Decoration - Colour Schemes

Colour Schemes will enchance your home. © Michelle Chaplow
Colour Schemes will enchance your home.

Colour Schemes

Colour is one of the simplest and least expensive ways to transform your Andalusian home into the dwelling of your dreams. And you might take a tip from the natives and go with Mediterranean favourites as these have been proven to perform under a strong sun: the sea-inspired ultramarine, the mustard tones so popular here, deep terracottas, watermelon and, of course, that brilliant white that promises to ward off heat as it stands against a sapphire sky.

Very likely you will arrive in southern Spain embedded with a different colour scheme, one that worked well for you under the light of another lattitude. Begin to open your mind to new colours by consciously exploring the new schemes that surround you here. It is also helpful to invest in a few Spanish home decorating magazines; even if you don't understand the text, you can absorb much information from the images. Finally, a brief introduction to the science of colour combination can help you make sense of what you see and, eventually, to incorporate it into a home decoration plan that combines local colour in ways that appeal to your personal taste.

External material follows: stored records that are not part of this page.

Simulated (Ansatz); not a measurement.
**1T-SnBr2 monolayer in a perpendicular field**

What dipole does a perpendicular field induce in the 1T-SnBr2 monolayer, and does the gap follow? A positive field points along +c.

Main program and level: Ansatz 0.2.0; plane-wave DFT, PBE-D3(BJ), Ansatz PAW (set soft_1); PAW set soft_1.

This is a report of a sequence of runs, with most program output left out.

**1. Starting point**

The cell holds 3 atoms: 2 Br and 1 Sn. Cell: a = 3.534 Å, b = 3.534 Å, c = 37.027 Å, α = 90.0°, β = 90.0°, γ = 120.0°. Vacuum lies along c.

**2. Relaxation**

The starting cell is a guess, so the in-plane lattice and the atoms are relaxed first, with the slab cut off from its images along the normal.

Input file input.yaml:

Monochromatic Colour Schemes
One of the simplest formulas for working with colours is the monochromatic, or single colour, scheme. This is where you look at a colour wheel - available for consultation at any store where paint is sold - and choose a single colour that appeals to you. Zeroing in on this colour, you begin to decorate using a variety of darker and lighter shades. In Andalusian terms this might involve mustard yellow - or Seville yellow, as it is known here - for sofas and chairs. Walls could be painted in a much lighter shade of of this muted colour, while throw pillows, curtains and other accessories stand out in darker, almost brown tones.

Monochromatic colour schemes are known by colour psychologists to be among the most relaxing schemes. However, they can relax to the point of boredom and this is where help from the next formula comes in.



Complementary Colour Schemes
Confusingly, complementary colours are actually contrasting colours. These are colours that stand opposite each other on a colour wheel, and they can be overwhelming when they are set side by side at full intensity - bright red and green, for example. However, when lighter or muted shades of contrasting colours are chosen, the results can be very complementary indeed.

The is the effect achieved when certain shades of blue are combined with yellow, one of the most popular colour schemes found in Andalusian ceramics. Incidentally, this delightful pottery, especially when blue predominates, looks very nice in a room painted in a light to medium shade of Seville yellow.

Other Colour Schemes
Using either the mochromatic or complementary formula you can create any number of ambiences in your home. But there are other ways to use the colour wheel as well. For example, you can choose two colours that appear next to each other on the wheel and expand into an infinite number of shades of each of these if you wish. Another possibility is to work with two complementary colours and then factor in a colour that sits next to either of these on the wheel. And if that isn't enough to inspire, then find the colour you are wishing to work with and locate the two colours that sit an equal distance away from it on the colour wheel - you might find some surprisingly nice companions.

To improve your skill at working with colour, spend time analysing your favourite home decoration images in books and magazines. Try to identify the colour scheme used in order to better understand the dynamics of combining shades from various parts of the colour wheel. An excellent book to help you further develop your colour savvy is Colour in Decoration by Annie Sloan and Kate Gwynn.

Always remember though, that the light in southern Spain is especially intense and will affect the ambience created by the colours you choose. Therefore, before venturing into new colours - especially those you don't see commonly used in local decoration - gather samples of fabric, paint, tile and other materials in order to live with your potential choice for at least a few days before deciding whether or not to dive in and start decorating.